DETROIT (AP) — Honda and some of the people suing the company over faulty Takata air bag inflators have agreed to a $605 million settlement.
The settlement, which still must be approved by a federal judge, covers owners of 16.5 million Honda and Acura vehicles with the inflators dating back to 2001. They could get up to $500.
Under the deal, Honda gets credit for spending $121 million on rental cars for customers who had to wait for parts. That leaves $484 million. Of that, Honda will spend as much as $199 million over four years finding owners with unrepaired cars and encouraging them to get the inflators replaced.
The rest goes to attorney fees and to reimburse owners for expenses such as rental cars and lost wages. Owners will have to apply to a court-appointed administrator to get money. They also can make claims that their cars dropped in value. If money is left after other expenses, owners could the $500.
Takata inflators can explode with too much force, blowing apart a metal canister and spewing shrapnel. At least 19 people have been killed worldwide due to the problem, which touched off the largest auto recall in U.S. history involving up to 69 million inflators.

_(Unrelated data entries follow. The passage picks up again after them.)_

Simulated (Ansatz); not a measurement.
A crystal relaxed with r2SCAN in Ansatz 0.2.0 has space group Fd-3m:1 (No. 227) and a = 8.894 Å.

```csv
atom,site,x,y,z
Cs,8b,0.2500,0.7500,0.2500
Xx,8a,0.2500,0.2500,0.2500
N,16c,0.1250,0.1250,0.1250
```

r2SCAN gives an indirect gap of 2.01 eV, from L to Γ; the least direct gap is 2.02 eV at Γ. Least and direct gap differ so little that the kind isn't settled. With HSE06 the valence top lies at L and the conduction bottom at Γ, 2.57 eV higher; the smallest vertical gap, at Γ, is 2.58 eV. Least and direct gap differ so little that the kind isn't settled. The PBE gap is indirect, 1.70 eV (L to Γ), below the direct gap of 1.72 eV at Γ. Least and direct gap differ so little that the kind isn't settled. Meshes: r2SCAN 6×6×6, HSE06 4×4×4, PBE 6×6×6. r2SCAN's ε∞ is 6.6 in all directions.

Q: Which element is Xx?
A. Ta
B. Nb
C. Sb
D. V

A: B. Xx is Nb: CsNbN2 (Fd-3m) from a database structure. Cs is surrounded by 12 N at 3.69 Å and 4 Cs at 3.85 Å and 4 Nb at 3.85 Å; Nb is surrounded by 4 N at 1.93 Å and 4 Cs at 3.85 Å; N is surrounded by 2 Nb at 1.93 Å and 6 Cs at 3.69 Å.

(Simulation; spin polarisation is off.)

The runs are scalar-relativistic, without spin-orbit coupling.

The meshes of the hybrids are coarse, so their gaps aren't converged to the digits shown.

Honda expects customers will get over $80 million. The company said it agreed not to contest an application by plaintiffs' attorneys for fees of up to 30 percent of the settlement, for a total of $181.5 million.
U.S. District Judge Federico Moreno in Miami will make the final decision on where the money will go.
Plaintiffs' lawyers already have settled with Toyota, BMW, Mazda, Subaru and Nissan and are pursuing claims against other automakers.
The settlement doesn't cover injury or death claims.